Saturday, August 24, 2013

The Blue Light of Dawn

It wasn't until we'd dated for a month or so and we were snuggled in bed, and I was gazing at her sleeping form in the blue light of dawn, that I suddenly noticed. My heart leapt at the moment of realization and I was a bit stunned by the fact that I hadn't realized until that very moment. She looked a lot like ex-Mistress.

"How could I not have noticed?" I asked myself over and over, as I looked at her, taking in all the details with new eyes. I laid there appraising her sleeping profile and my heart sank with every confirmation: curly red hair, milky skin, curves, blue eyes...

I couldn't believe that I hadn't put it together before; it seemed so obvious now. There were even similarities in their facial contours and features. I found that if I squinted a little, it was perhaps too easy to imagine that I was lying next to ex-Mistress.

I felt a confusing mix of feelings. On one hand, it felt kind of good to imagine it was ex-Mistress, but that made me also feel guilty and weird. Guilty because here I was, lying next to someone and pretending she was someone else. Even if it was brief, even if it was just to try on the feelings to see what they felt like, it seemed wrong. I felt weird about it, too, like it was wrong and I shouldn't do it, but also I was a bit angry at myself for enjoying it when I really should have been over ex-Mistress long ago.

I don't know how I didn't notice the similarities before, since they seem so clear in hindsight. I honestly wasn't paying enough attention to see the whole picture; while they look alike, they also are very different, with completely different styles and personalities. I just never put it together until that early morning lying by her side; who would have expected the dim light of dawn to be so clarifying?

Monday, August 12, 2013

Note to Self

LET GO. Stop clinging tightly to bullshit situations you gave up for good reason.

LET GO -- none of it is relevant in this moment. Drop the bag, the rope, whatever -- walk away.

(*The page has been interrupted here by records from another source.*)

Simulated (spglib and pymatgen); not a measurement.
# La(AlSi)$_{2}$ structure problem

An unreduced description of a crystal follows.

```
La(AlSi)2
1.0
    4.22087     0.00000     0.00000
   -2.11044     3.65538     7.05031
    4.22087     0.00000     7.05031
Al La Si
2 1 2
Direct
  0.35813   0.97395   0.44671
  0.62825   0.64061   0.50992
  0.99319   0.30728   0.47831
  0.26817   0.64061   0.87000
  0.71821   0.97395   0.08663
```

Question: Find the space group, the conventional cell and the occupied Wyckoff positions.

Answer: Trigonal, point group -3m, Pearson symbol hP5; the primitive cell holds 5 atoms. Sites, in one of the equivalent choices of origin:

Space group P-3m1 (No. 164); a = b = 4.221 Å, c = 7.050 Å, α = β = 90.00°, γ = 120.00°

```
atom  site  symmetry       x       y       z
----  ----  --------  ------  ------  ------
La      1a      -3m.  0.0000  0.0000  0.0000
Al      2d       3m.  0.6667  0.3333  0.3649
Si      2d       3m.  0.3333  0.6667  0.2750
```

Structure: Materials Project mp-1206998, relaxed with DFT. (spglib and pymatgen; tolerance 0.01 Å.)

There is no sense in getting worked up or pissed off about what they are doing now. It may make no sense, it may make your blood boil, but it's no longer any of your concern. Try to look on the bright side and see this as a good thing; not your problem anymore!

You cannot change people and they cannot be fixed. They sometimes must continue to make the same foolish mistakes until they learn for themselves -- nothing you say or do can replace the stark light of a hard-earned lesson.

Know, too, that some people are damaged, and may not see or appreciate what you have to offer. It's frustrating, but if you know and have an appreciation for your own worth, it will sting less when others don't.

The things that others do as a result of their damage should not be taken personally, as it demonstrates unhealed wounds and is more about the person's history than it is you. Remember this damage and treat it with as much compassion as you can muster, but don't let it snare you. Drill this into your brain: if it doesn't feel good, it's not worth it.

Thursday, August 08, 2013

On Neglect



 If someone wants to be a part of your life, they'll make an effort to be in it. Don't bother reserving a space in your heart for someone who doesn't make an effort to stay. 
"People do what people actually want to do. This simple statement holds itself to be true in 99% of people's lives. If a person really wants to do a certain thing, and they have their heart set on it, then more than likely they will accomplish it. This especially holds true in a lot of relationships you may encounter, if you haven't already encountered it. When someone doesn't show up when they say they will, always cancels plans, or just doesn't come around even though they have ample opportunity to, chances are they really don't want to be a part of your life. 

"Realizing and accepting this may be a very hard pill to swallow, but is essential for one's happiness. To combat this, it is essential that you cut the people out of your life who make no time for you when they have the opportunities to. Doing so will free your mind eventually, and will also free your calendar. Now you have time to spend with someone who wants to spend that time with you as much as you want with them. Starting new relationships may seem difficult at first, but change is an essential function of life. We must embrace change and let the things go in our lives that are broken, and that have no possible way of being fixed. You ultimately can't make someone make time for you, so it is imperative that you find someone who has no qualms with and that is enthusiastic about you, and vice versa."

-- J. Johnson

Saturday, August 03, 2013

Subspace

The scene is set; the lights dimmed to a warm red-orange glow, music pulsing softly in the background. It feels cozy and dreamlike, my skin bare and my body vulnerable, a centerpiece offered up for amusement. In darkness, blindfolded, I sink into the most lovely and relaxing place where the edges of my physical body blur. I revel in the warmth and languor, losing myself and absorbing it until I am full and beyond. Unexpectant and yielding, I become a mass of sensations, played like an instrument in the affectionate hands of a master. My body and mind meld in liquid form, silky and viscous like melted chocolate.